Empire of Exceptions: The Making of Modern Brazil
Brazil may be one of the 21st century’s emerging superpowers, but its history is a mystery to many. Gabriel Paquette tells the story of its early years as an independent state.
The Age of Revolutions largely bypassed the Portuguese empire. By 1783 Britain’s 13 North American colonies had broken definitively with the mother country; France’s wealthy, sugar-producing stronghold of Saint-Domingue (modern Haiti) descended into political turmoil in 1791; even Spanish America was engulfed by civil unrest after 1808, the year in which Napoleon’s armies flooded across the Pyrenees and occupied Spain.

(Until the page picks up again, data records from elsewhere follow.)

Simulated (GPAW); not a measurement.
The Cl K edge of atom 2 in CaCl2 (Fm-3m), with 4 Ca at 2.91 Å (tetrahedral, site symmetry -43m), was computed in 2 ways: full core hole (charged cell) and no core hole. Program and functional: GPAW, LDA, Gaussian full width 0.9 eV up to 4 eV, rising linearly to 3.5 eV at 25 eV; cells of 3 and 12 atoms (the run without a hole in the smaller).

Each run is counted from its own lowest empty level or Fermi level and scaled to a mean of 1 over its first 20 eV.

The situation in the Portuguese Atlantic world was different. Portugal’s alliance with Great Britain enabled its royal family to escape the French armies and flee to the New World aboard British ships. Portuguese America, modern Brazil, was thus spared the crisis of authority that caused the unravelling of Spain’s dominions in the New World. The future João VI (1767-1826), who ruled Portugal as prince regent in place of his mentally infirm mother, Queen Maria, was the first European monarch to set foot in the Americas, in 1808. He quickly endowed Rio de Janeiro with the institutions befitting its new status as interim capital of a global empire, setting up a parallel administration, as well as theatres, royal palaces, a botanical garden and a bevy of government buildings. The Rio of the time was dubbed a ‘Tropical Versailles’ by the early 20th-century historian Oliveira Lima.